Be it in relation to DWI or another criminal offense, an idea has to run the gauntlet called the North Carolina legislative system before it becomes law. After a state law has been passed, cities gain the power to enforce it on their own terms—as long as enforcement doesn't come into conflict with the law itself.
The process of creating laws at the state level is relatively the same as how the federal government does so: draft a bill, read it, get it approved in committee, read it some more, adopt it, submit it to the head honcho, and get it signed. This is, of course, an oversimplification of a legislative Rube Goldberg machine, but this is the basic idea.
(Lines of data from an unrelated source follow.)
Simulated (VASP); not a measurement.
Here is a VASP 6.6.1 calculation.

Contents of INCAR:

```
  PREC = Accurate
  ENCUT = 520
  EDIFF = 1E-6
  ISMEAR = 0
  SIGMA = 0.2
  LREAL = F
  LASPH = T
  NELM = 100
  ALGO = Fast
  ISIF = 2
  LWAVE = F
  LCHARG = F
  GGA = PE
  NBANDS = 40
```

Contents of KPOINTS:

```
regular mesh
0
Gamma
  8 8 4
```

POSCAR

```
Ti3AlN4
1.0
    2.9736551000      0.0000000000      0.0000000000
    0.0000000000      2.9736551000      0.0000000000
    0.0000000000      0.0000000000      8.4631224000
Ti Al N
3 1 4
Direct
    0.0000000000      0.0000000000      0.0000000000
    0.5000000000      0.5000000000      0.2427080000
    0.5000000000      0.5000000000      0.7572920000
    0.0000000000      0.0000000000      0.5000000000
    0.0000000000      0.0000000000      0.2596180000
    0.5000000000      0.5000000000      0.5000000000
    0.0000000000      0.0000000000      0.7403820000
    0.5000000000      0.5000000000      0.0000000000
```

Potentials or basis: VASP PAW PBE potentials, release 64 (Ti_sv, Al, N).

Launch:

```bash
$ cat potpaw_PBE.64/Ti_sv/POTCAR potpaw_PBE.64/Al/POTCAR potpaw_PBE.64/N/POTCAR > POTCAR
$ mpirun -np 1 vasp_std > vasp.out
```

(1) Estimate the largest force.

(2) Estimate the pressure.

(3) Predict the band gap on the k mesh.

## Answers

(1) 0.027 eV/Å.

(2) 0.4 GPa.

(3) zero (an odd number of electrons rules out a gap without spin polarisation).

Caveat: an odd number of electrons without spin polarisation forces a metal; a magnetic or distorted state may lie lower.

What most people don’t know is that many laws are born from the ideas of private citizens or groups. According to the General Assembly's nifty flowchart, some laws start as the brainchild of a concerned citizen or group's mind. Mothers Against Drunk Driving (MADD), for instance, pioneered DWI legislation in various states in part by using a popular writer's death to justify the initiative.
That writer was Margaret Mitchell, the woman behind Gone With The Wind. In 1949, as she was crossing a street with her husband in Atlanta, a taxi driver named Hugh Gravitt struck Mitchell by accident while driving impaired. Mitchell was the first DWI fatality to have made the front pages. You don’t have to be a lawmaker to change the law – you just have to have the right idea.